Fetching RSS feed of recently uploaded packages https://pypi.org/rss/updates.xml
Each entry in the RSS feed looks like this
<title>package-name 0.2.1</title> http://pypi.org/pypi/package-name/0.2.1 short description 25 Mar 2016 12:36:38 GMTAccessing the link followed by /json returns a JSON structure with a lot more details about the specific version of the given package. Like this:
{ "info": { "maintainer": null, "docs_url": null, "requires_python": null, "maintainer_email": null, "cheesecake_code_kwalitee_id": null, "keywords": null, "package_url": "http://pypi.org/pypi/PACKAGE", "author": "Person Name", "author_email": "user@domain", "download_url": "UNKNOWN", "platform": "UNKNOWN", "version": "1.0.0", "cheesecake_documentation_id": null, "_pypi_hidden": false, "description": "Some long description....", "release_url": "http://pypi.org/pypi/PACKAGE/1.0.0", "downloads": { "last_month": 0, "last_week": 0, "last_day": 0 }, "_pypi_ordering": 0, "classifiers": [ "Development Status :: 5 - Production/Stable", "Intended Audience :: Science/Research", "License :: OSI Approved :: GNU General Public License (GPL)", "Operating System :: OS Independent", "Programming Language :: Python", "Programming Language :: Python :: 2", "Programming Language :: Python :: 3" ], "name": "PACKAGE", "bugtrack_url": null, "license": "GPLv3", "summary": "short summary", "home_page": "URL", "cheesecake_installability_id": null }, "releases": { "1.0.0": [] }, "urls": [] }
We save these two data structures and in addition we try to determine if the package has Git repository and if Travis-CI is configured in that repository.

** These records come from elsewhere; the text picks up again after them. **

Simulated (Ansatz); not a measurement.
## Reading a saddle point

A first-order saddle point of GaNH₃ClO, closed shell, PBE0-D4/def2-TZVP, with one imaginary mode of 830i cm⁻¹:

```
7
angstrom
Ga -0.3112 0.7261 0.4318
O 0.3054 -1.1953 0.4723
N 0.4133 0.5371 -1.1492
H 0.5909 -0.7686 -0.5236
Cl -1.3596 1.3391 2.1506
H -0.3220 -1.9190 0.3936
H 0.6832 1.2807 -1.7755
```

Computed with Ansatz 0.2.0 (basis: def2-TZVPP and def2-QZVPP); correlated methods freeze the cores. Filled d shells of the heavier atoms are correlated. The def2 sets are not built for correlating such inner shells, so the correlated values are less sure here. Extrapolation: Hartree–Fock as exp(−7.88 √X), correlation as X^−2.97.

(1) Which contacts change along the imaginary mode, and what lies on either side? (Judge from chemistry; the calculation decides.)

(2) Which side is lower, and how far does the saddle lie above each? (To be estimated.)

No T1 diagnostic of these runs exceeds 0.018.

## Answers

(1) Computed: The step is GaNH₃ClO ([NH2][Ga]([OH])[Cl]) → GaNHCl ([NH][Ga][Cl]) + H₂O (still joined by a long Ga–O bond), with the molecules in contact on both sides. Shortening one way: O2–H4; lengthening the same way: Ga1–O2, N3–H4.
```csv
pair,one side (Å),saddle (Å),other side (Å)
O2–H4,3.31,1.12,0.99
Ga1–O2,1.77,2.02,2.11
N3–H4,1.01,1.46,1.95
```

We cannot store the data received from Pypi as it is in a MongoDB database as it has places where the version number is a key and has . in it which cannot be a key in MongoDB.
Show statistics about each field we show on the stats page.
Go over all the packages that have dependencies and add all the dependencies to the database.
Manual research
$ mongodb
> use pydigger
> db.packages.find().count();
> db.packages.find({ "home_page" : /gitlab/ }).count();
> db.packages.find({ $and: [{ "home_page" : { $not : /gitlab|github|bitbucket/ } } , { "home_page" : { $not : /^(UNKNOWN|)$/ } }] }, { home_page: 1 });
db.packages.createIndex( { github: -1 } )
db.packages.createIndex( { split_keywords: -1 } )
db.packages.createIndex( { name: -1 } )
db.packages.createIndex( { upload_time: -1 } )
Failed to index:
db.packages.createIndex( { author: -1 } ) db.packages.createIndex( { license: -1 } )
Enabled monitoring in the Docker version of the production server.
db.enableFreeMonitoring()